Skip to content

ADR-0599: Cross-Backend Parity Audit — Full Extractor Matrix (2026-05-18)

  • Status: Accepted
  • Date: 2026-05-18
  • Deciders: lusoris
  • Tags: cuda, sycl, vulkan, hip, ci, parity, audit

Context

The fork ships 17 distinct SYCL GPU twin extractors, 17 CUDA twins, 17 Vulkan twins, and 18 HIP registrations alongside the 20 CPU-only base extractors. Up to this point, parity was verified only for the three production-model features (ADM + VIF + motion) via the lavapipe gate (ADR-0176/0177/0178). A systematic, single-pass audit covering every registered extractor had not been run. Any new extractor registration (e.g. the ADR-0545 dedup pass, ADR-0533 HIP sweep) could silently introduce cross-backend divergence that the existing gate would not detect.

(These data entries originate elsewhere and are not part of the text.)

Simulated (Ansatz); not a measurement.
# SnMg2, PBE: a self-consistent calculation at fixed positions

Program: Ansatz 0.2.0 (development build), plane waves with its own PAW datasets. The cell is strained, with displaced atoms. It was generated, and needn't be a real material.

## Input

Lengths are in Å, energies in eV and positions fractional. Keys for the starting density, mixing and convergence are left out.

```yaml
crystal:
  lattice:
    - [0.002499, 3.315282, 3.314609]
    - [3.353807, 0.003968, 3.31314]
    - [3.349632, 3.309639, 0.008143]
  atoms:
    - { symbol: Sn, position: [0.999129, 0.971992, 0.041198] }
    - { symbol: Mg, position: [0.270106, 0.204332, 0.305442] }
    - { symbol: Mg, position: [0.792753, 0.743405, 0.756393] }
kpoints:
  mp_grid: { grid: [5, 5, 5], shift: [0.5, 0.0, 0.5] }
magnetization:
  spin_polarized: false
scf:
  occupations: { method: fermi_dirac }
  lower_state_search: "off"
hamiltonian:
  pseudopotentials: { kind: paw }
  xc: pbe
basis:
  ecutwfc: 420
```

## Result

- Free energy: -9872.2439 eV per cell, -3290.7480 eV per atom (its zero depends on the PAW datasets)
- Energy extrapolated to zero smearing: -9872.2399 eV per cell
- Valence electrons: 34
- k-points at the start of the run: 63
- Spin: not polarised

The user directed a full sweep: enumerate every entry in feature_extractor_list[], invoke it on the Netflix golden 576x324 fixture across all available backends (CPU, SYCL, CUDA, Vulkan, HIP), compare pooled means and per-frame values at full IEEE-754 precision (--precision max), and report any divergence at or beyond the ADR-0214 places=4 bar.

Decision

Run the full parity matrix in the vmaf-dev-mcp container on 2026-05-18 and publish results as Research-0550. The audit uses --precision max (IEEE-754 %.17g) to avoid the 6-decimal-place JSON format floor masking sub-1e-5 deltas. Backend isolation is achieved with --no_sycl, --no_cuda, --no_vulkan flags in turn. HIP is probed but limited to scaffold/ENOSYS (no discrete AMD GPU on the audit host).

Alternatives considered

Option Pros Cons Why not chosen
Extend existing lavapipe gate (ADM+VIF+motion only) Already automated, zero new code Covers only 3 of 18 extractors; new extractors remain unaudited indefinitely Does not fulfil the "every registered extractor" requirement
Per-PR cross-backend matrix in CI Catches regressions immediately Requires lavapipe + CUDA + SYCL runners simultaneously; expensive; gate time >5 min Deferred; this audit is a one-shot snapshot to establish the baseline
ULP comparison (integer representation) Finest-grained metric Requires source-level instrumentation; pooled JSON is the only output surface --precision max gives full double precision without instrumentation

Consequences

  • Positive: Establishes a clean all-exact baseline for all 18 CPU extractors across SYCL, CUDA, and Vulkan as of commit e5d26e238 (2026-05-18). No P0 or P1 findings. The ADR-0214 places=4 gate is satisfied by a margin of several orders of magnitude (exact bit-for-bit agreement) for every tested extractor. The earlier 3.1e-5 ADM-scale1 delta documented in metrics-backends-matrix.md is no longer observed — it was eliminated by the ADR-0178 + ADR-0545 kernel hardening and registry dedup waves.
  • Negative: HIP parity is still unmeasured (no discrete AMD GPU). Requires a follow-up on a gfx1100/gfx1030 host. The ADR-0551 audit confirmed real HSACO kernels exist for all 18 HIP extractors; parity numbers are pending.
  • Neutral: speed_chroma, speed_temporal, and integer ssim (vmaf_fex_ssim) have no GPU twins — this is an intentional design choice, documented here as a registration coherence note (not a bug).

References

  • Research digest: Research-0550
  • ADR-0214 (cross-backend parity gate, places=4 requirement)
  • ADR-0176/0177/0178 (Vulkan VIF/motion/ADM gate, original scope)
  • ADR-0545 (registry dedup pass — removed 67→18 Vulkan entries, SYCL twin dedup)
  • ADR-0533 (HIP extractor sweep registration)
  • ADR-0551 (HIP extractor audit — confirmed all 18 have real HSACO kernels)
  • req: The user directed the full systematic sweep in the session briefing of 2026-05-18.